I agree a lot with this article.

First, I think yes, there were far more issues than slavery. One side has tried to make the war about nothing but slavery. However, the other side has tried to dismiss this reason completely. Anyone who has read the newspapers of the time or studied the Lincoln, Douglas debates knows that slavery was an overriding factor of the time and was one of the fuses that started the whole thing. It was also a foundational piece of the economics of the South and the reason why there were trade embargoes and tariffs.

Regarding slavery, I don't believe we could have or should have done what some Libertarian's suggest and just have ‘bought’ them. That continues to justify that they were property. An individual can't be bought or sold. An individual’s greatest right is self-ownership. The government buying everyone’s freedom would have sent a message that it considered humans nothing but chattel.

Regarding how we got into the war, I believe Lincoln didn't initially see this as a legal secession but an illegal insurrection. I believe he did find justification in Article 1, Section 10 of the Constitution: “No State shall enter into any Treaty, Alliance, or Confederation...” He may have even seen this not as an initial move by the States but by certain elements within the States.
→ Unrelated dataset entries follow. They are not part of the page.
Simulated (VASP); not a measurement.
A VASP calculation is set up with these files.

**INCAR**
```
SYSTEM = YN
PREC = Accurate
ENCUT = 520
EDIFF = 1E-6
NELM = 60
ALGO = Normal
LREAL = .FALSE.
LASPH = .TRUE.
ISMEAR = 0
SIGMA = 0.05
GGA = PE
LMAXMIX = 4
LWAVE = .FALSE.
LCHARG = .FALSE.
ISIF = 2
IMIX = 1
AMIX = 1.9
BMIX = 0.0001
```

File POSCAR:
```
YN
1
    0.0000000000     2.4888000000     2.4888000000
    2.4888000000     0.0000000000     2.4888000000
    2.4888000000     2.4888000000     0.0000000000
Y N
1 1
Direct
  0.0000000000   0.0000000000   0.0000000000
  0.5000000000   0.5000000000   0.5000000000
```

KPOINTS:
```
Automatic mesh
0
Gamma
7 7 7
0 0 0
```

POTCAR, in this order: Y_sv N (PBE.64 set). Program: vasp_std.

Regarding the war, things snowballed, at first it was small rebellions that built and built.. it wasn't one day everybody was happy, the next day, it was all out war.

Regarding how the war progressed and suspension of Constitutional liberty. It is hard to live in a man's shoes, but there was Constitutional authority in for many of the amendments that allowed for variance in a time of war. For example, Amendment 3 includes: “in time of peace”, Amendment 5 includes: “except in cases arising in the land or naval forces, or in the Militia, when in actual service in time of War or public danger”...

Now, as to the other Libertarian philosophical arguments, and where my Objectivist leanings differ from Libertarian thought, is that Individual Rights always trump State's rights. At that, States do not have rights, only an Individual can have a right. A State has a role, just as the federal government does. The further away from the individual, the lesser the role should be. One of the arguments for succession was the continued right of the State to subvert individual rights- the right of self-determination (ownership). There is a proper role for the Federal Government to step in IF individual rights are being subverted. States Rights(sic) are not the be-all, end-all. Individual Rights are.

Was Lincoln a tyrant? IMHO, No. He was a man caught up in extraordinary circumstances trying to make the best of the situation he was in and preserve our country.

Could he have made different decisions that would have made the war unnecessary? Possibly, but none of us (nor did Lincoln) have a magic time machine where we can jump back and forth and test different solutions. All any of us have are the choices we make with the obstacle in front of us.